EURONEWS –In a “clampdown” on illegal deforestation, the UK government has introduced a law that will force businesses to check more carefully where their materials are coming from.
Companies will be banned from selling items that use raw materials sourced in a way that breaches local laws to protect forests and other natural environments in the country where they are produced. It has been dubbed a “world first” by Zac Goldsmith, Minister of State for Pacific and the Environment.
As the UK gets ready to host UN climate talks, known as COP26, the country hopes these measures will encourage other nations to do more to protect the rainforest.
At the moment it can be difficult to trace the source of products such as soy, beef, palm, and leather. It was recently discovered that a fifth of soy and beef exported from Brazil to the EU came from illegally deforested land.
A consultation by the UK government about the new law received 60,000 responses with 99 percent of people agreeing that legislation needed to be brought in.
The new law calls for companies to increase transparency and do their “due diligence” by checking whether the items they produce are contributing to the illegal destruction of the environment. But it isn’t yet clear exactly how companies will prove their products are not coming from these places.
Polisano has called for companies like Tesco to instead cut down on the kinds of items that fuel deforestation in the Amazon and other crucial forests. “They must reduce the amount of meat and dairy they sell and drop forest destroyers from their supply chain immediately.”
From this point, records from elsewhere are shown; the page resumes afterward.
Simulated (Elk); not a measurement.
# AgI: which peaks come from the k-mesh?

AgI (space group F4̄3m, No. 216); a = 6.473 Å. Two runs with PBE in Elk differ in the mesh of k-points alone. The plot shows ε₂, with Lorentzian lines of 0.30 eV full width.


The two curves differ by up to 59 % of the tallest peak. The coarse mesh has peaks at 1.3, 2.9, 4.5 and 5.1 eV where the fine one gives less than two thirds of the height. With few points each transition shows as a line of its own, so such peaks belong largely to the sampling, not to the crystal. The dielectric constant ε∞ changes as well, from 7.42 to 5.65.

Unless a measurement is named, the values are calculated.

As the host of COP26, there is pressure on the UK to show international leadership on essential climate issues like these. The government says that the new law is just one of a number of ways it plans to tackle deforestation in the future.
“In every conceivable way, we depend on the natural world around us. Rainforests cool the planet, provide clean air and water, and are a haven for some of the most endangered species on Earth – and so protecting them must be a core priority,” says Goldsmith.
“Our new due diligence law is one piece of a much bigger package of measures that we are putting in place to tackle deforestation.”